Updated on 2025-08-22 GMT+08:00

Configuring the Hive Column Encryption

Scenario

Hive supports encryption of one or multiple columns in a table. When creating a Hive table, you can specify the column to be encrypted and encryption algorithm. Insert statement can be used to encrypt data in a column.

Hive supports two column encryption algorithms, which need to be specified during table creation.

  • AES: The encryption class is org.apache.hadoop.hive.serde2.AESRewriter.
  • SM4: also called SMS4. Its encryption class is org.apache.hadoop.hive.serde2.SMS4Rewriter.

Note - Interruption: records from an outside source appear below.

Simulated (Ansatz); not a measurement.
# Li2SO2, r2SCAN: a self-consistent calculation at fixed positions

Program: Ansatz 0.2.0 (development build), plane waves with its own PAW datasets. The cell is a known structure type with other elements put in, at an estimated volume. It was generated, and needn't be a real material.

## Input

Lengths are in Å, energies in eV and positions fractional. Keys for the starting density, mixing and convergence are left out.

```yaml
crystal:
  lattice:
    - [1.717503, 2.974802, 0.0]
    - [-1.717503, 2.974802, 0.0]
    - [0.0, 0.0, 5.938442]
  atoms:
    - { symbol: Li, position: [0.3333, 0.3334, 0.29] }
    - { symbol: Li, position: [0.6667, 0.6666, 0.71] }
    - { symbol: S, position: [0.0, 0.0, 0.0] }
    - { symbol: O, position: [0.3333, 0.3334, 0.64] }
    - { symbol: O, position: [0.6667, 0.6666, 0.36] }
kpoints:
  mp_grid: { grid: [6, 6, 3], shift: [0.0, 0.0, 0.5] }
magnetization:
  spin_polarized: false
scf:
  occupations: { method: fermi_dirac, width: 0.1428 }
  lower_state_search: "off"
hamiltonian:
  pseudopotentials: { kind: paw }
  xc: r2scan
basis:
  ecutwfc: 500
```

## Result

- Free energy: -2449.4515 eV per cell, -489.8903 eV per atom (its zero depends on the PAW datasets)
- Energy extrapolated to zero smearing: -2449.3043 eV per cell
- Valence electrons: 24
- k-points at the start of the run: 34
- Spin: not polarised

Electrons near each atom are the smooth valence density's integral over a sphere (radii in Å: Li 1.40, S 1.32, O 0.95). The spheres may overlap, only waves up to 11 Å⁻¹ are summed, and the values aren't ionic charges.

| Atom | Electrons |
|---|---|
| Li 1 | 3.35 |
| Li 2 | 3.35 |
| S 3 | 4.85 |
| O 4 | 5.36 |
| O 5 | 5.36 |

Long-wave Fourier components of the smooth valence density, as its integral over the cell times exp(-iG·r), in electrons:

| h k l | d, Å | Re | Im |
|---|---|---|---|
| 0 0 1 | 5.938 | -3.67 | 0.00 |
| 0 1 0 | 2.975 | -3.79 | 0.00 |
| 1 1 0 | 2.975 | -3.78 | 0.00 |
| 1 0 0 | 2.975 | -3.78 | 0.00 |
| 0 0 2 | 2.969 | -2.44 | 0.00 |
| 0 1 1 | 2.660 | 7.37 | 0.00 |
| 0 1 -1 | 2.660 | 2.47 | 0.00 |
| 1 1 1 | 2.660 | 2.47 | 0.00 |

When you import data from a common Hive table into a Hive column encryption table, delete the original data from the common Hive table as long as doing this does not affect other services. Retaining an unencrypted table poses security risks.

Notes and Constraints

Columns can be encrypted only for Hive tables in TextFile and SequenceFile formats stored in HDFS. Columns cannot be encrypted for views and Hive over HBase tables.

Prerequisites

  • The cluster client has been installed. For details about how to install the client, see Installing a Client.
  • A Hive service user has been created and granted the permission to create Hive tables. For example, the user has been added to the hive (primary group) and hadoop user groups. For details about how to create a Hive user, see Creating a Hive User and Binding the User to a Role.

Creating a Hive Table with Encrypted Columns

  1. Log in to the node where the client is installed as the client installation user.
  2. Go to the client installation directory, configure environment variables, and authenticate the user.

    Go to the client installation directory.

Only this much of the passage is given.